Oligopoly is closer to monopoly than to pure competition.  Ease of entry and exit in monopolistically competitive markets forces firms into a slightly more competitive mode.

Monopolistic competition requires easy entry and exit into industries in which many potential suppliers compete vigorously with makers of close, but not perfect, substitutes for their “brand-name” products.

 

Monopolistic competitors do not base decisions on the anticipated individual reactions of their many competitors, so they are not mutually interdependent in the way oligopolists are.  Product differentiation (e.g., packaging, advertising, or styling), however, gives them some control over prices.

 

            Few models of firm behavior occupied the vast middle ground between pure competition and monopoly until the 1930s, when the works of Joan Robinson and E. H. Chamberlin made it clear that most earlier models left huge gaps.[1] The continuum from competition to monopolistic competition through oligopoly to monopoly is not smooth, and where an industry fits may change over time. For example, 40 years ago automaking was clearly an oligopoly; General Motors, Ford, and Chrysler sold roughly 95 percent of all cars in the United States. Rambler, Jeep, Hudson, Studebaker, and Packard sold the other five percent, but these firms have died or been absorbed into the "Big 3." However, competition from BMW, Fiat, Honda, Hyundai, Nissan, Toyota, Volkswagen, and other foreign carmakers has moved this oligopolistic industry a bit closer to the monopolistically competitive mode.

 

Monopolistic competition resembles pure competition in allowing easy entry or exit, but differs because each firm produces a differentiated good. Monopolistically competitive industries have:

            1.         Large numbers of potential buyers and suppliers.

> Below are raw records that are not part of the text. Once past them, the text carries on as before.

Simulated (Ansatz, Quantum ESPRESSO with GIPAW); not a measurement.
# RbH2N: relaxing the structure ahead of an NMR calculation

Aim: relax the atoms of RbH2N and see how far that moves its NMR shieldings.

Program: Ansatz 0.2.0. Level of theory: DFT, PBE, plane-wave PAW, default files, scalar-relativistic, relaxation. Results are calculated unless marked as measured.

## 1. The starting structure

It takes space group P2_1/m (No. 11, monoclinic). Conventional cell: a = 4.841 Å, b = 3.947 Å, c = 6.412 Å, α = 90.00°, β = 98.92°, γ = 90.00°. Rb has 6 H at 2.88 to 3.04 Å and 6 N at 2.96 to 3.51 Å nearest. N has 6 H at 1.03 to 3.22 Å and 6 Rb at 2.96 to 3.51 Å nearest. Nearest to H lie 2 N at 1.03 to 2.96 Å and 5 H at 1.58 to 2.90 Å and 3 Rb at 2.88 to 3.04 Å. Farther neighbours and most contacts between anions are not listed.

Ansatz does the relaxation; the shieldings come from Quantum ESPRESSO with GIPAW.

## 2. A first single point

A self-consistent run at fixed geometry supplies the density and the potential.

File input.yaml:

            2.         Differentiated products that are close substitutes.

            3.         Easy entry or exit in the long run.

 

Successful product differentiation creates market power by expanding the demand curve the firm faces and decreasing its price elasticity; this can allow a monopolistic competitor to act a little like a monopolist. Each monopolistic competitor has some control over price. But, as we shall see, like competitors, monopolistic competitors earn only normal profit in the long run because entry by potential competitors is easy.

 

Short-Run Pricing and Output

A monopolistic competitor's profit-maximizing short-run price and output combination is shown at point a in Figure 2; output q0 is sold at price P0. Regardless of market structure, all firms maximize profit by producing where marginal revenue equals marginal cost. In the short run, this successful firm's economic profit equals the shaded area.

Figure 2 1

            Monopolistic competitors may suffer short-run losses; profits would be impossible if a firm's average cost curve were always above the demand curve. Like all firms, a monopolistic competitor would minimize losses by selling that output where marginal revenue equals marginal cost, as long as the price it could set (average revenue) exceeded average variable costs.

 

Long-Run Adjustments

Monopolistic competitors differentiate products to exploit short-run profit opportunities, and would like their profits to persist. These hopes are usually frustrated because typical monopolistic competitors earn only normal profits in the long run; the long-run industry adjustments parallel those for pure competition. Entry of new firms seeking profits cannot be prevented, which may increase production costs. Profits are also dissipated because prices fall when new competitors expand output and take customers from existing firms.

 

            This shrinks the demand for a successful firm's products. When new firms enter the market, the demand curves of established firms shift leftward and become more elastic, ultimately leaving all firms in an equilibrium of the sort shown in Figure 3. Marginal revenue equals marginal cost at point a, and the long-run average total cost (LRATC) curve is just tangent to the demand curve at point b. This tangency allows the firm to sell its output at a price just equal to average cost (Pe = ATCe), yielding only normal profits in the long run. Product differentiation allows the prices of comparable goods to vary in monopolistic competition, but only within a narrow range.

Figure 3 2

Resource Allocation and Efficiency

Pure competition is allocatively efficient because marginal social benefit equals marginal social cost (P = MSC), and is productively efficient because average costs are minimized. In Figure 3, demand would be dc  for a pure competitor; the equilibrium at point c entails more production which is sold at a lower price (Pc= min LRATC= MC) and more output than would be produced by a monopolistic competitor.  Note that, even though both perfect and monopolistic competitors only realize normal profit in the long run, the monopolistically competitive price is higher (Pe), and each firm sells less (qe).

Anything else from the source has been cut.